Singer/songwriter Bridget Kearney (of Lake Street Dive) evokes a heavy weight on “Roman Sunset,” a breathtakingly intimate, emotional, and achingly poignant meditation on endings and the death of empires – and the latest single taken off her fourth solo album, ‘Comeback Kid.’
Stream: “Roman Sunset” – Bridget Kearney
Like most people of a certain demographic, I think about ancient Rome all. the. time.
For me, it stems back to 2013, when I visited an exhibit on life (and death) in Pompeii and Herculaneum at the British Museum that deeply humanized that era in human history. Since then, the parallels between the present and 2,000 years’ past have seemed ever-clearer; not to mention, the rise and fall of the Roman Empire is truly fascinating.

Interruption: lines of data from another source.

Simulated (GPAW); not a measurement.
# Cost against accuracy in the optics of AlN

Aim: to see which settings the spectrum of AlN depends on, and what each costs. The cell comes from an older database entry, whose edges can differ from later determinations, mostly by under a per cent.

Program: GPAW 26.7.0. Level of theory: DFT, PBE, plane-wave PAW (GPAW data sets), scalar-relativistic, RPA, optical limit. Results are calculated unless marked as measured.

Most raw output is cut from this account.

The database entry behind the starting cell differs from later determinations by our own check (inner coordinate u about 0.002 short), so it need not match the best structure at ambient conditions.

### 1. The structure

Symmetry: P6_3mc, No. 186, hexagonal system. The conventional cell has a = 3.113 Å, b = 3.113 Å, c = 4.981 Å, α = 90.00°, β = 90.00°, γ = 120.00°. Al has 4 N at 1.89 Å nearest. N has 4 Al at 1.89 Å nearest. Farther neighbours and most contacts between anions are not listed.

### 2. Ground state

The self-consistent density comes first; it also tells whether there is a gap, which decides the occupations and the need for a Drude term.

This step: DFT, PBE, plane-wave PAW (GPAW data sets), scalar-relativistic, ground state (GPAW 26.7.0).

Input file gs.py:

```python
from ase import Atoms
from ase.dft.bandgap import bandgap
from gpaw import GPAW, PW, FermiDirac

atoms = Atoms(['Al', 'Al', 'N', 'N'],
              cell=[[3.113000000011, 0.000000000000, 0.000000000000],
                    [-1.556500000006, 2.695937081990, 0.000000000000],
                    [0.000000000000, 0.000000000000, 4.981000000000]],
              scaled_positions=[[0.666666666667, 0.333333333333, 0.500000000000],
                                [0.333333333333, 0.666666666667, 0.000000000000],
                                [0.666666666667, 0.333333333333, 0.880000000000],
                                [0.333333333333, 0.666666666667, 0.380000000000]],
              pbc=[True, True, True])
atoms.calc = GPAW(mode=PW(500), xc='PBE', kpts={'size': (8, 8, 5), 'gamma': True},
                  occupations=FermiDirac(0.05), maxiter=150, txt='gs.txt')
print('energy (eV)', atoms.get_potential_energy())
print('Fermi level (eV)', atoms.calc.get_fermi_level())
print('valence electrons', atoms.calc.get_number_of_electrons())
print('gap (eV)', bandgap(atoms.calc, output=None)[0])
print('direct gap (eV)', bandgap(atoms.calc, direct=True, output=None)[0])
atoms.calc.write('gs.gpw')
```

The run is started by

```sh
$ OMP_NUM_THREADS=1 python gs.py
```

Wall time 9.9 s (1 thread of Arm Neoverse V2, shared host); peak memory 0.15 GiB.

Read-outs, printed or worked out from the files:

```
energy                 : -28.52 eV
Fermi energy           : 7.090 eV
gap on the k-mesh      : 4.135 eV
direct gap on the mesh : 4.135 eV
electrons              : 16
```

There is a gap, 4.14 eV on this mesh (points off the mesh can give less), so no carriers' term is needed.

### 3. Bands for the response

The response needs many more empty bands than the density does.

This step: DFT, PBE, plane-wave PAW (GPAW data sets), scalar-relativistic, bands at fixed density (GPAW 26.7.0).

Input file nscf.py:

And these days, it feels like another empire is starting to fall; the cracks were already there when I was born, but in recent years they’ve grown in number and size. To be clear, political turmoil is nothing new – that’s basically been the United States’ modus operandi since our nation’s founding (if you think it’s bad now, the 1800s were nasty) – but the tension and discord is at an all-time high. People aren’t just living with different opinions; they’re existing in different worlds, being fed different “truths” under the same national roof. As some individuals resort to violence while high courts and states restrict long-held civil rights and liberties… well, how could it not feel like downfall of America? The golden years weren’t even that golden (as of 2022, the country had been at war for 225 out of the 243 years since its founding in 1776), and there’s little hope for national unity in the current climate.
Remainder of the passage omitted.